Balancing Innovation and Integrity in Bluemix

IBM has let their actions speak for their current areas of focus, as recent steps taken in the world of cloud, analytics, and application development have evidenced. This emphasis on promoting a resource intensive atmosphere has brought us Bluemix, helping to power hybrid cloud applications and solutions for commercial purposes, IoT, and analytics. Upon the recent announcement to jointly create the Open Container Platform (OCP), a coalition promoting the interoperability of containers in hopes to foster the rapid growth of container-based solutions, we see Big Blue’s vast network come alive to support such defined initiatives of driving innovation in cloud, mobility, security, and analytics.

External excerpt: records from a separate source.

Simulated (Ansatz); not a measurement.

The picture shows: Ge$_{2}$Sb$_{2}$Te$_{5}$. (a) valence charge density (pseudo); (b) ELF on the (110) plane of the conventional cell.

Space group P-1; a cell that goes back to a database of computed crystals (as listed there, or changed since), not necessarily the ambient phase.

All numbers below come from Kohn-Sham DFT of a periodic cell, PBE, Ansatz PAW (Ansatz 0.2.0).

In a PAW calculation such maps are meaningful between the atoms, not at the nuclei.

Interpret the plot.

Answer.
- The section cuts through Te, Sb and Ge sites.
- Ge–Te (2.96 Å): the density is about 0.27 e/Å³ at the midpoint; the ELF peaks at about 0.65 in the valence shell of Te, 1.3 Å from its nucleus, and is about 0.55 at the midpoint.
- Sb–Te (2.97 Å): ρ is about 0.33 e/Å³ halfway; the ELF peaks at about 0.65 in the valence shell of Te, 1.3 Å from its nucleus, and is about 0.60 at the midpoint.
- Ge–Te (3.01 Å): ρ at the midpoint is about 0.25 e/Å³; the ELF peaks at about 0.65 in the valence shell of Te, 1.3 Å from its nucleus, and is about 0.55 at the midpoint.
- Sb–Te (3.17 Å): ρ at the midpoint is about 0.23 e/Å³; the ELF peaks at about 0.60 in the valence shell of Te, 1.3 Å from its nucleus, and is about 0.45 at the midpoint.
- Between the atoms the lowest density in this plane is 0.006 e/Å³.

As CIO.com points out in an interview with Mohamed Abdula, VP of Strategy & Offering Management for Cloud Foundation Services at IBM, service scalability, openness in both architecture and general conception, and the utility of hybrid all drive Bluemix, set the foundations for the Bluemix appeal to developers at all levels.

  1. Services. "Bluemix is very much a rich and leading edge platform with the highest number of services to build from — data, mobile, integration, etc."

  2. An open philosophy and architecture. "Everything that they're going to build takes advantage of that whole philosophy and architecture that we built around open"

  3. A hybrid approach. Whether customers need their applications to run on public cloud, private cloud, on-premises infrastructure or some combination thereof, Sogeti knows the applications they build will run on that deployment. "Leveraging things like containers and OpenStack mean they can do it on a public implementation or a dedicated instance or local," Abdula says.

"Our strategy around cloud is to make all of these clouds behave as one," says Angel Diaz, vice president of Cloud Architecture & Technology at IBM. "No application, no solution is an island. Everything is connected."

This interconnectedness is consciously met with precaution, however. As Diaz puts it, one of the biggest challenges with containers currently is that they can contain vulnerable code. Since the basic idea is to allow developers to use containers to build micro-services that can then be strung together to rapidly build new services, it’s vital to accurately identify if something in a container hasn't been patched or has known vulnerabilities before those containers come to serve as the foundations of broadly applicable services.

Integrating with awareness is key, in a world increasingly cyber-dependent, threats are detrimental to not only commerce, but the integrity of institutions and establishments which our activities are based around. So development, and the speed at which we are able to innovate is often maintains some dependence on the security and integrity on the foundations of this innovation.

The point at hand is that the promotion of development oriented and innovative solutions cannot be isolated. IBM sets an applaudable example in this specific case, noting that innovative ecosystems cannot be decoupled from security, even more important in an interconnected environment. How these environments will be protected, secure, and maintain their integrity.will be paramount to the legitimacy of astoundingly exciting innovation.